It’s an expression lets you subtly repeat your point. And it gives you an excuse to explain your point another way. 

Odds are that any time you explain something, a significant percentage of readers struggle to follow along. And when they get confused, you know what happens? They give up – they click off, they toss the page, or they shut down their screen.

But when your reader sees that little phrase, “In other words,” she subliminally realizes, Hey, it’s okay that I didn’t get it the first time. I’ve got another chance. Or maybe the reader skimmed over your first point and now, his eyes catch the phrase, “In other words,” and he thinks, I’ll read this point here and I’ll be caught up.

In other words, there’s tremendous persuasive power in repetition. The more a reader is exposed to a point – the more you repeat the point – the more familiar it becomes. 

How To Use This Simple Phrase for Writing More Powerful Content

Insert “In other words” into your content in order to …

1. Summarize your idea

Distill a lengthy, complicated, or confusing point into a succinct summary

Little Miss Muffet sat on a tuffet, eating her curds and whey.  In other words, she sat down and had a snack. 

2. Reinforce your idea

Use a synonym to say the same point but in a slightly different way.

Little Miss Muffet sat on a tuffet, eating her curds and whey. In other words, she sat on a stool while she ate a bowl of cottage cheese.

3. Clarify your idea

Restate your point so that your reader doesn’t misunderstand.

Little Miss Muffet sat on a tuffet, eating her curds and whey.  In other words, she was minding her own business during snack time.

4. Expand your idea

Add to your original point with more detail.

Little Miss Muffet sat on a tuffet, eating her curds and whey.  In other words, she sat on a stool – not a clump of grass – and snacked on a particular kind of soft cheese.

5. Make the idea more memorable

Make your point a second time with an illustration, comparison, contrast, interesting fact, testimonial, or quote.

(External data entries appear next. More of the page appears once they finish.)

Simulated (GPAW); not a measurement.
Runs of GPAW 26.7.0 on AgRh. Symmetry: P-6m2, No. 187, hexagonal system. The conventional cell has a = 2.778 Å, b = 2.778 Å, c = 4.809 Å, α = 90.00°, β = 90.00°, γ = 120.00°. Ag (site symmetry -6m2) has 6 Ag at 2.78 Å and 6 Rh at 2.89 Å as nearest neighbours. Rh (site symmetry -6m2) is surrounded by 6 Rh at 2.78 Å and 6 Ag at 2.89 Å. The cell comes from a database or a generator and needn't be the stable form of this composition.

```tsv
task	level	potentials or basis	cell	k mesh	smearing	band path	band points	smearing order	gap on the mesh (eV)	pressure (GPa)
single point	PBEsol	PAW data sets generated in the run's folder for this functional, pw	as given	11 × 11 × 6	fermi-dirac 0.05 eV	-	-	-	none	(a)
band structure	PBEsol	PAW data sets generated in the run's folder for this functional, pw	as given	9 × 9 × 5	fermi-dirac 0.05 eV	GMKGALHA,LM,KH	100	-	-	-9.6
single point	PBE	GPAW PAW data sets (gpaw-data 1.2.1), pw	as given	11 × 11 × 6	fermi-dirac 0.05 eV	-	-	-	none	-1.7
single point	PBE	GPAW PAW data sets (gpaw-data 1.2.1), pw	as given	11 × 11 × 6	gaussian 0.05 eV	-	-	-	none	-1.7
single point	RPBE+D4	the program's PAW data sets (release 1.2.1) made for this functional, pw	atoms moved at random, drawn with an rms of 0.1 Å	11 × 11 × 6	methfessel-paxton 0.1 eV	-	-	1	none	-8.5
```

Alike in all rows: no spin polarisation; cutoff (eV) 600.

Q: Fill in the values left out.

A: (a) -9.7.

Little Miss Muffet sat on a tuffet, eating her curds and whey.  In other words, she was eating cottage cheese, which is a byproduct of the cheese making process comprised of both lumps and liquid.

Eight Other Ways To Write “In Other Words”

Use these variations of “In other words” to write more powerful content.

  • Put Differently
  • Put Another Way
  • Put It Simply
  • This Means
  • What I Mean Is
  • That Is
  • In Plain English
  • Simply Stated

In other words, you don't have to use the same phrase in order to repeat yourself.